HINT...you could start by writing your equations as $$2\cos\frac{2\theta_1+\theta_2}{2}\cos\frac{2\theta_1-\theta_2}{2}=\frac{X}{1.5}$$ And $$2\sin\frac{2\theta_1+\theta_2}{2}\cos\frac{2\theta_1-\theta_2}{2}=\frac{Y}{1.5}$$ Now divide these equations and obtain$$2\theta_1+\theta_2=2\arctan\frac YX+n\pi$$

You can then substitute for $\theta_2$ into one of the original equations, expand the compound angle term and then use a compound angle transformation to obtain a solvable equation for $\theta_1$

Answer 2

here is another way to do this. square the two equations and adding them gives you $$\frac1{2.25}(x^2 + y^2) = 2 + 2(\cos \theta_1\cos(\theta_1+\theta_2)+\sin \theta_1\sin(\theta_1+\theta_2)=2+2\cos \theta_2 $$ that is $$\theta_2 = \pm\cos^{-1}\left(\frac1{4.50}(x^2+y^2) - 1\right) $$ now use this value in the equation $$\cos \theta_1 + \cos (\theta_1 + \theta_2)=\frac x{1.5} $$ to find $\theta_1.$

Answer 3

There is no general method for solving every system of non-linear equations. However, the system you stated does have a reasonable solution, and comes up in robotics, specifically, solving the inverse kinematics of a 2 link arm.
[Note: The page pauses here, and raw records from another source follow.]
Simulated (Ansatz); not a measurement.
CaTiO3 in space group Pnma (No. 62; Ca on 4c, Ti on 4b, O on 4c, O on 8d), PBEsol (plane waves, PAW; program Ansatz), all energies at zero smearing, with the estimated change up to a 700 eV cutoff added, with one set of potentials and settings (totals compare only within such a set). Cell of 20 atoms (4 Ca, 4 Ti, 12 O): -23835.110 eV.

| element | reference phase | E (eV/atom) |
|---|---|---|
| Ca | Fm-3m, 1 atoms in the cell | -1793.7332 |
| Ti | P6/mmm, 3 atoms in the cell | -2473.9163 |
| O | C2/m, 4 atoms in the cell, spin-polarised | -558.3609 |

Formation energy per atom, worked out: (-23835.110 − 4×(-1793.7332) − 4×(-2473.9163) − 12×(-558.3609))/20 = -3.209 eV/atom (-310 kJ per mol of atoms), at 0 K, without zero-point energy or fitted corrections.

Suppose we have the following 2 link arm with link lengths $l_1,l_2 > 0$, and we wish to find the joint angles $\theta_1,\theta_2$ to get the end of the second joint in the desired position $(x,y)$.

http://www.cs.dartmouth.edu/~devin/cs81/lectures/lecture04/inverse2r.png

For a given $\theta_1,\theta_2$, the position of the end of the 2nd link is given by: $$x = l_1\cos\theta_1+l_2\cos(\theta_1+\theta_2)$$ $$y = l_1\sin\theta_1+l_2\sin(\theta_1+\theta_2).$$

(Note that if you substitute $l_1 = l_2 = 1.5$, you get the system in your question).

We can solve this problem either algebraically, or geometrically. I'll do it geometrically.

Using the Law of Cosines, we get that $\cos C = \dfrac{l_1^2+l_2^2-(x^2+y^2)}{2l_1l_2}$.

Hence, $\cos\theta_2 = \cos(180^{\circ}-C) = - \cos C = \dfrac{x^2+y^2-l_1^2-l_2^2}{2l_1l_2}$.

Therefore, $\theta_2 = \pm\arccos\left(\dfrac{x^2+y^2-l_1^2-l_2^2}{2l_1l_2}\right)$. Note that there are 2 solutions, one where the arm looks like the diagram above, and another where the arm is bent in the other direction.

Also, from using the Law of Cosines, we get $B = \pm \arccos\left(\dfrac{(x^2+y^2)+l_1^2-l_2^2}{2l_1\sqrt{x^2+y^2}}\right)$.

Using basic right angle trigonometry, we have $\theta_1+B = \text{atan2}(y,x)$.

Therefore, $\theta_1 = \text{atan2}(y,x) \mp \arccos\left(\dfrac{(x^2+y^2)+l_1^2-l_2^2}{2l_1\sqrt{x^2+y^2}}\right)$. Note that the $-$ solution for $\theta_1$ is paired with the $+$ solution for $\theta_2$, and the $+$ solution for $\theta_1$ is paired with the $-$ solution for $\theta_2$.